Retired Lt. Gen. Jacinto C. Ligot and his wife, Erlinda Ligot, who had both been charged by four counts of tax deficiencies worth Php428 million, has been acquitted by the Court of Tax Appeals (CTA).
The CTA Third Division acquitted the Ligots in a decision promulgated January 8—mainly because of an extensive paper trail of bank evidence was stricken off the record for violating bank secrecy laws.
Associate Justice Ma. Belen Ringpis-Liban said in the decision written by herself with the concurrence from Associate Justice Erlinda Uy:
“With the state of the evidence in these consolidated cases, the prosecution failed to prove that the accused Spouses Ligot have other assets purchased with [the] undeclared income.”
The Ligot-couple is now out on bail, escaping one of the biggest corruption scandals in Philippine military history, first exposed in 2004 and had culminated in multiple investigations in 2011. Back then, Ligot was a comptroller of the Armed Forces.
In his term as a comptroller, he was accused of amassing unexplained wealth.
The first to be exposed in 2004 was his successor, retired Maj Gen Carlos Garcia, who also once faced plunder charges until he entered into a plea bargain deal with under then Ombudsman Merceditas Gutierrez.
After a series of Senate investigations in 2011, then military chief Angelo Reyes, who was also dragged into the issue, took his life in front of his mother’s grave.
The prosecution accused Ligot of acquiring tax deficiencies worth Php 428 million for four years since 2001.
“A perusal of the Statements of Assets Liabilities and Networth (SALNs) shows that accused Jacinto Ligot did not declare bank deposits, assets and investments, the value of which are beyond their compensation,” said the decision, citing the case built by the Department of Justice (DOJ) prosecution.
The prosecution added:
“Considering that accused Erlinda Ligot is described as a mere ‘housewife’ in these documents with no source of income, there can be no other conclusion that the accused Spouses Ligot failed to declare their true and correct income in their ITR, thereby evading the payment of correct income taxes.”
Aside from bank assets, the prosecution said the Ligots bought real estate properties including a 14-hectare land in Malaybalay City; two Paseo Parkview Tower 2 Condominium units with one parking slot in Makati City; a unit at Essensa East Forbes Condominum; properties in Anaheim and Orange County in California; and a parcel of land in Tanay, Rizal.
Still to face
The Anti-Money Laundering Council (AMLC) was able to generate a report of the mismatch in assets and lawful income but in 2015, the CTA struck all evidence off the record because they did not fall “within any exception of the best evidence rule.”
The CTA said the AMLC probe was sanctioned for a case at the Makati Regional Trial Court (RTC)—not for the tax cases.
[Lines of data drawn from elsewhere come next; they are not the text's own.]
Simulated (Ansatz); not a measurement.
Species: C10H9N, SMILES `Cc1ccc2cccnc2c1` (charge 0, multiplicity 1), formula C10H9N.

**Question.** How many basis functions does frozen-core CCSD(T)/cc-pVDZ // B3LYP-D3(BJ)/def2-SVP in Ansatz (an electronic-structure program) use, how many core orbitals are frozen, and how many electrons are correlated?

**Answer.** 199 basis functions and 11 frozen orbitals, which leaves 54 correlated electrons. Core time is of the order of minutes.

Bank secrecy laws in the Philippines will not apply in certain cases such as impeachment, cases related to the Human Security Act, and some kinds of forfeiture cases such as when a deposit makes its way to a wrong account and the bank needs to retrieve it.
“Those exceptions, also find no application in the case of the accused Spouses Ligot,” the CTA ruled.
“Having no assets purportedly purchased with other income, they could not have willfully violated Secs. 254 and 255 of the National Internal Revenue Code (NIRC). In the face of all the foregoing, we have reasonable doubt of the guilt of the accused Spouses Ligot,” added the tax court.
The Ligots are still to face a related P55-million forfeiture case at the anti-graft court, Sandiganbayan.
The earlier deficiency assessment of the Bureau of Internal Revenue (BIR) still stands, according to the CTA.
“The records of this case do not show that the Formal Letter of Demand and Final Assessment Notice (FLD/FAN) was even protested by the accused Spouses Ligot despite actual knowledge thereof, as discussed above. If that is indeed the case, then as regards the civil liability of the accused Spouses Ligot arising from obligation, the FLD/FAN would have been rendered final and executory,” the CTA explained further.